BTW, I'm not as high level a skater as you either. I've used Coronation ace, and a few other blades, but not Gold Star, Gold Seal, or Pattern 99.

lyssykw, one way or another, you have to gamble. If your coach has frequently recommended Ultima Freestyles, I personally would assume that your coach has gotten positive feedback on that recommendation, and that it has frequently led to the specific positive results the coach seeks for you. Also that it works fairly well with the skating techniques your coach advocates. That doesn't necessarily mean they are 100% certain the best possible choice for you, because your anatomy is not your coach's anatomy, but, unless you have reason to assume otherwise, I would assume it a more likely good bet than staying with what you've got, though an expensive bet.  You might well have a significant transition period, because of the change in rocker radii - but it is a change your coach is advocating for you.

(OTOH, I believe Doubletoe is also an experienced coach, whose recommendations have presumably also worked well with her students.)

Speaking of expensive, Ultima Freestyle blades are also available in the premium cost Matrix line.

  http://www.jacksonultima.com/en/Index.aspx?product=Ek78qFaLrZECV75YEHHHgA1A2B3C4D5E1A2B3C4D5E

which are AUS 8 stainless steel. Some of us have found that stainless steel lasts longer and retains edges longer, has fewer rust issues, and feel that it is well worth the extra cost. The Matrix line is also somewhat lighter than the other Ultima lines. But check first with your skate tech to find out if he/she can sharpen Matrix blades, because some sharpening equipment doesn't fit them - he/she needs a special gig. (Likewise for Paramount.)

Many skate techs say that Ultima (and Paramount) blades have fewer problems with blade warp and unintended variations in initial blade shape than MK/Wilson blades like Gold Seals and Gold Stars. All the skate techs I have asked have said Ultima reasonably high end blades are very well made (they also sell very cheap beginner and rental blades, which I won't similarly praise), so you don't need to worry about that, if that has been your main issue.

Of course, in the end, it is your risk and your decision.

"The king of spin" sounds like marketing hype. I assume it is meant to imply that Gold Seal typically spins better than some of the other Wilson blades, and possibly MK blades (same company and factory now, but different models and marketing), but I wonder how well that extends to other brands.

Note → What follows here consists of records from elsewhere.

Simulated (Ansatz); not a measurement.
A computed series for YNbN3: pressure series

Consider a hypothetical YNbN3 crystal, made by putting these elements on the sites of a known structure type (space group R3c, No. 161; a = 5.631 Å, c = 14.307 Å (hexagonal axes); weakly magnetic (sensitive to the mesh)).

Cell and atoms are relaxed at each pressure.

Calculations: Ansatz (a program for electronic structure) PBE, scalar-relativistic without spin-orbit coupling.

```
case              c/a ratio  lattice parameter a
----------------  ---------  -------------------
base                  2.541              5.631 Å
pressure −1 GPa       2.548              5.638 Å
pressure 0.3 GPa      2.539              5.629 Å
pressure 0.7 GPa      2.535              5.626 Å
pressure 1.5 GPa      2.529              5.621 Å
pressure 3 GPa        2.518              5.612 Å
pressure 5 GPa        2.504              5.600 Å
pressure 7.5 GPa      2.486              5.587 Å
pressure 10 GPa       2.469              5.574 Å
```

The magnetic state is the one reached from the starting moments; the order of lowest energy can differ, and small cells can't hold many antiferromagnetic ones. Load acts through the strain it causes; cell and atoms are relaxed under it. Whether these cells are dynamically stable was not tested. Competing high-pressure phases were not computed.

High end Olympic caliber skaters most often use Wilson or MK blades, but it is also true that MK/Wilson has had a long term policy of giving away blades to elite level skaters and coaches, and have been around a long time, so it is hard to know how much that means. Last I knew, Ultimas and Riedells were gaining in popularity among the general figure skating population over MK and Wilson, including in the U.S.